Here’s a look at what a trusteed IRA is, why it was an easy-sell “dream product” until the Secure Act came along, and why it, although no longer a dream product, still has an important role in estate planning for retirement benefits under the Secure Act's 10-year rule.

Quick review: A trusteed IRA is an individual retirement account. It is just like any other IRA except it is in the legal form of a trust instead of the more common custodial account. For tax purposes there is no difference--both are just regular old IRAs (or Roth IRAs, as the case may be).

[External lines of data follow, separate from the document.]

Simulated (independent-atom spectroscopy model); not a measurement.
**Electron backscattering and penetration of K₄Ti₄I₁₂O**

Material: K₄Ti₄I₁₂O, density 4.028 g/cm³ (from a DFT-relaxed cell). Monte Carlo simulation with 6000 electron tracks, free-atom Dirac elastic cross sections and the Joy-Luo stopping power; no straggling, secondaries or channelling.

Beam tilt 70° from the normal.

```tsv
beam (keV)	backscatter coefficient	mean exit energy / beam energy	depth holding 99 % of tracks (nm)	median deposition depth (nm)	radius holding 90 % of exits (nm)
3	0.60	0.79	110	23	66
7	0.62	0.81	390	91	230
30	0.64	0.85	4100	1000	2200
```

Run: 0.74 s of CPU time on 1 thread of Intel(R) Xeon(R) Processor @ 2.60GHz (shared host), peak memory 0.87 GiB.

Before the Secure Act came along, the financial advisor whose firm offered trusteed IRAs had a terrific sales pitch: “We’re already managing the investments in your IRA. You want to leave your IRA to your children or grandchildren for a long-term gradual life expectancy payout. Did you know you don’t need to get a separate trust written up and name said trust as your IRA beneficiary to accomplish that goal? Instead, for no fee increase over what you’re paying us now, the IRA itself can contain the terms of the trust! And then we here at XYZ MegaBank will continue to manage the funds after your death, and we will pay out minimum distributions annually for 30, 40, 50, or whatever years to your children/grandchildren--plus more if you wish to specify larger distributions. We are professional trustees, and our trusteed IRA agreement is already IRS-approved. The trusteed IRA is the ideal vehicle to combine investment management and distribution management for you and your heirs!”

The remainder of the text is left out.